Here’s what Santa added in the bag to combat EGS:

  1. The next three Hiccup the Viking Books by Cressida Cowel (M-ito loves these).
  2. The next four Droon books by Tony Abbot
  3. Carcassonne (an award wining tile game about building a city in medieval times by Rio Grande Games for 8+ and for 2-5 players)
  4. The Settlers of Catan (another award-winning game for 10+ and 2-5 players)
  5. Gamewright Games: Going Nuts, Say Cheese, and Constellation Connect (still one of my favorite game companies for kids – card games and dice games like you’ve never seen before)

Hobbit Tales

I’m reading The Hobbit, by JRR Tolkien, to M-ito. I’ve been waiting to read it to him forever. Well, since I read it when I was ten or so. My friend Joe showed it to me and I read it and fell in love with it’s total sense of adventure immediately. I’m a sucker for a fantasy story. Dwarves, dragons, elves, hobbits, hero’s wizards – you can’t beat it. Since then I’ve read it twice but it’s been over ten years since the last time. I’ve told myself it would be great to read it to my son or daughter one day. Now that I have a son, I’ve been eyeing it each year, and looking at M-ito to wonder if it was time yet. This year since starting school he read How to Train Your Dragon by Hiccup Horrendous Haddock III (traslated from the Norse by Cressida Cowel) and a number of other books on his own that speak of adventure and new worlds, swordplay and dragons. With Hiccup under his belt I thought it was time for The Hobbit. It’s dark and there’s lots of danger and the tone is menacing, but so far he’s loved it.
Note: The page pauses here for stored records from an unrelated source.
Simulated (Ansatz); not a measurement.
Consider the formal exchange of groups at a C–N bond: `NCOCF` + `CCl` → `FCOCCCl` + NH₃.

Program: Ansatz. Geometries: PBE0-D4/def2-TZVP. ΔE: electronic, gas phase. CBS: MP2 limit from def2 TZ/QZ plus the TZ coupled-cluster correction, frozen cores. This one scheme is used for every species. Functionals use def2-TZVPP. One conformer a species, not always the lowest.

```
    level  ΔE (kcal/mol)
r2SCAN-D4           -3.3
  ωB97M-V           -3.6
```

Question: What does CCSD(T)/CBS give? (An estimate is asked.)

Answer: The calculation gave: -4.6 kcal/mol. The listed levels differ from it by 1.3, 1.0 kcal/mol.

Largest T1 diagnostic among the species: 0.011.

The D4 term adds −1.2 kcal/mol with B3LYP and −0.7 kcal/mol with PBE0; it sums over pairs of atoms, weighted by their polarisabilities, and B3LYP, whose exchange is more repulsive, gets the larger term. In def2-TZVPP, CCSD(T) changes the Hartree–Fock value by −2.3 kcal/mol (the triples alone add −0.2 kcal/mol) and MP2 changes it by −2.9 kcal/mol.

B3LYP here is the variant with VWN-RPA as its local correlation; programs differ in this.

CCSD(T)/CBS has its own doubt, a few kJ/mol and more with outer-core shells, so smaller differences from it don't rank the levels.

Reading it has been hard, though, bitter-sweet to be exact. My friend Joe, who told me about the book after he’d read it, had been my best friend since we were both in 4th grade together. We met the first day of school – a new school for me – I left my lunch box behind and Joe took it home with him. He lived down the block from me. I went to his house to retrieve it and so a friendship was born on a sunny September day. We saw each other every day until, when we were both in seventh grade, maybe a month away from the end of school, he was killed. It was a freakish accident. He walked home from school early without letting anyone know. There were torrential rains. Crossing the rail road tracks he was hit. I can still picture the black sky, still hear the downpour against the school roof while I sat in math class. They announced his death over the loud speaker just before school ended.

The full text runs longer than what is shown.